We discovered this summer a new (for us) and delightful way to enjoy an overnight in Provincetown without getting in the car and suffering through the five-to-seven-hour nightmare that is Cape Cod traffic in summer. Instead of cursing our way through the drive from Boston to P-Town, the fingertip of the hand of the arm that is the Cape map configuration, we hopped onto a Boston fast ferry and cruised from Long Wharf next to the Aquarium, to this funky town in 90 minutes, hassle free.
The ferry docks right in the center of town, and you can walk to Commercial Street, the main drag (so to speak, and a great venue to see the drag queens), in a minute. In another minute and a half we had walked the three blocks up the hill to Salt House Inn, a modernized and renovated 19th Century building that was the Dexter Inn until this year a talented couple of New Yorkers brought it beautifully up to date but not too much.

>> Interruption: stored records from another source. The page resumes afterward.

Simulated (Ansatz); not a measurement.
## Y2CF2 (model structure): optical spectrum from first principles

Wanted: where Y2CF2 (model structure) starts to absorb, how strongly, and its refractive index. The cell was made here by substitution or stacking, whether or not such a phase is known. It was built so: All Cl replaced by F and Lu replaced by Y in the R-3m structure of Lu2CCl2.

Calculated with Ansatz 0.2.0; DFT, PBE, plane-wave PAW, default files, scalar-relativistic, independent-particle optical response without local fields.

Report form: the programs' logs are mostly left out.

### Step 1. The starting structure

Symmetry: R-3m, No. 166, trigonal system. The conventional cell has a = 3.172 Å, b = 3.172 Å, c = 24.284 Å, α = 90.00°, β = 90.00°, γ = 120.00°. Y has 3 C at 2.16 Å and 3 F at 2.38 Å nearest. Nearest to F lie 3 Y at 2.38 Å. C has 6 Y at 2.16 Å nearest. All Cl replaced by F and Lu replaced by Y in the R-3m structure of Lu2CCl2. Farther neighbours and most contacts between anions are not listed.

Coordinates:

Interior architect Kevin O’Shea and British born co-owner David Bowd had spent their summers in Provincetown and knew exactly what overnight guests wanted in a bed and breakfast, and they put a fresh approach to the 15 guest rooms and dining room, all of which are now a clean, white, spare contemporary version of a Cape Cod beach cottage. While the roomy bathrooms are totally updated, with glass enclosed walk-in rain showers and spa amenities, the bedrooms are all white wood, each with a ‘wall of curiosities” above the beds, which feature a collection of old tools and signs and knickknacks that take one back to colonial New England days. Even the lampshades are clean and spare, with just the metal bones of the shades surrounding the light bulbs, but no fussy shades themselves.
We stayed in the loft, which is an enormous bedroom on the second floor with a claw foot bathtub in the room, as well as a TV with hundreds of channels, wiFi, and a sitting corner with desk. With the upstairs sun deck outside and the little garden patio down below, Salt House Inn provided a calm oasis away from the frenetic activity of the art galleries and iconic tourist shops of downtown Provincetown.
We spent the rest of our day in Provincetown visiting the many art galleries and could have spent hours at Norma Glamp’s Rubber Stamps at 212 Commercial Street, a greeting card shop with selections so unique and humorous that customers regularly break into uncontrolled laughter as they choose enough cards for the whole year of birthdays and weddings and special events. The owner seemed to enjoy the comedy-club mood that permeates his shop.
We had dinner with Provincetown friends at their favorite restaurant, Jimmy’s Hideaway, and slept like babies in our enormous all white-on-white bed at the inn.
O’Shea is also the chef for the inn’s buffet breakfast, baking all the pastries from scratch each morning. You can sit at a communal table or off by yourself in a cozy nook of the room, or on the outside patio.
The name of the inn comes from two sources: the property was originally comprised of cottges for salt mine workers, and Bowd, who has been in the hotel business for 30 years, is from the English village of Salt. The two don’t believe in strict hotel rules such as check-in times; guests can check in whenever they please, and whenever the rooms are ready.
We enjoyed the leisurely breakfast in the morning and chatted with some of the other guests before walking to the 11 a.m. ferry, cruising back around the Boston Harbor Islands, and stepping off the dock at 12:30, primed and ready for the rest of the day in downtown Boston. There are earlier ferries for someone who wants to head straight to work from a weekend in P-Town.
Rates at the inn, www.salthouseinn.com, are $150 to $395, depending on the room and the season, and the inn will remain open this year on November 4, “to make sure,” O’Shea said, “that our guests don’t miss the Halloween fun in this town.”